Sex can be compared to fire. Fire is a good thing when it is properly used - it can warm you, it can create beautiful works of art like pottery and it can also light your path so that you can see where you are going. But when fire gets out of control it can be damaging and destructive.
Much like fire, sex is also a gift that when experienced the way it was intended - within the boundaries and commitment of marriage - it can be a wonderful thing. But when sex gets outside of its boundaries, it can be harmful and devastating.
Casual sex, friends with benefits, hook ups, flings, sexual experimentation….our culture has a very skewed perspective about sex. So let’s talk about the true definition of sex: Sex is a great gift designed by God for married people. Sex was created for one man and one woman together forever, committed in a marriage relationship. Society has distorted the design for sex, but the truth is, when sex is enjoyed the way that it was intended to be enjoyed…within marriage…it retains its wholeness and can be enjoyed to the fullest.
The consequences of sex outside of marriage such as STDs and unplanned pregnancies are often talked about but what is less talked about, but is equally as impacting, is the emotional disconnect that happens when we have sex with someone other than our husband or wife. If we’re being honest, we recognize that each time we give ourselves sexually to someone who we are not married to, our emotional and spiritual well-being is affected. There is a pain we feel deep within ourselves when we reduce sex to a purely physical act. Sex is so much more than that. Sex is the fusion of two souls. So when we move from one sexual partner to the next, we have to first break away our soul that has been infused to that person through sex.
Think of it this way…when you have sex….you are being sewn or super glued together…but if you are not committed to that person…when you or your partner choose to walk away, you have to rip out the stitches and pull apart the flesh because sex is meant to bind you permanently. Is it any wonder then that casual sex causes some serious pain and scarring. Pain that we were never meant to experience because we were never meant to be separated, we were meant to stay connected for life. That is why when you have sex outside of its boundaries, it chips away at your soul and becomes more and more difficult to bond.Marriage was intended to protect us from pain not to keep us from pleasure. Sex within marriage is not meant to spoil our fun, but frees us to enjoy sex to the maximum.
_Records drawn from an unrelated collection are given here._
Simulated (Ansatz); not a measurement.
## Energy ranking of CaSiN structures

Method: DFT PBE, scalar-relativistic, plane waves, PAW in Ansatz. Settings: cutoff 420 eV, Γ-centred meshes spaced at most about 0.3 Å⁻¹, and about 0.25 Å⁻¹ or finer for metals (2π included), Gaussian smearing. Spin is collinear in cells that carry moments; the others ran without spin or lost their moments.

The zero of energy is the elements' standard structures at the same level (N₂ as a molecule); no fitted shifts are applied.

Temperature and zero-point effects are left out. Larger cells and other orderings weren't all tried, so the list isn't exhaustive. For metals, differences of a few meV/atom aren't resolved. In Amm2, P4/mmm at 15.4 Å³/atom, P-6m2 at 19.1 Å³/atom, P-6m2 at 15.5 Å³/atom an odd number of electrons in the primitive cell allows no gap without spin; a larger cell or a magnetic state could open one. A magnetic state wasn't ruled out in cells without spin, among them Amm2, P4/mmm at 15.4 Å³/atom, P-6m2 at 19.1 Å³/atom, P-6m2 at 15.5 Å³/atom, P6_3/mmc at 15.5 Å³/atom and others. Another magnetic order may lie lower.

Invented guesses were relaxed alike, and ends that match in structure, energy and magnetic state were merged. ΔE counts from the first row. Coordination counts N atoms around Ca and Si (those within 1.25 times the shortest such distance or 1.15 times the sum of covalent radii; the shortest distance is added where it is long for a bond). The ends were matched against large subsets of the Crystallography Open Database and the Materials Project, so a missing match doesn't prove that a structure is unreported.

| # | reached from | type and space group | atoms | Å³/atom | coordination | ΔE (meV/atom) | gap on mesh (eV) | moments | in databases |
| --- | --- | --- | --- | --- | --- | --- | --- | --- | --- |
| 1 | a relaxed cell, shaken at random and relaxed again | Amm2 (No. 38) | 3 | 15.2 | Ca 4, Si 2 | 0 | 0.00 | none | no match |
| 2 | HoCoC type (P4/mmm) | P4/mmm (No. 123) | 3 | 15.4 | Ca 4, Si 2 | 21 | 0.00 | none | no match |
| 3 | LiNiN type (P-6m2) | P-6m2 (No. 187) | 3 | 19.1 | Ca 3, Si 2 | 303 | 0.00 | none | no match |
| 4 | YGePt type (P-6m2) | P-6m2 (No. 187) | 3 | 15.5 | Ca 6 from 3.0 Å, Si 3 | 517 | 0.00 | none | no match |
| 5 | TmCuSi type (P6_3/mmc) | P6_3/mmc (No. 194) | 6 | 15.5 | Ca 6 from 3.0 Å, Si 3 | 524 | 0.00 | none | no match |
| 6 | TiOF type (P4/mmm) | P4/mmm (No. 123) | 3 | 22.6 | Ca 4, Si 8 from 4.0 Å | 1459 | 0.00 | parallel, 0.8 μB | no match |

The good news for anyone who has already experienced sex outside of marriage is that it is never too late to enjoy the fullness of sex. Healing is possible. You can’t go back and make a new beginning, but you can start today and create a new ending. Commitment to enjoying sex only within the protective walls of marriage is always possible. It’s a choice you can make today, no matter what happened yesterday. It’s a choice you won’t regret.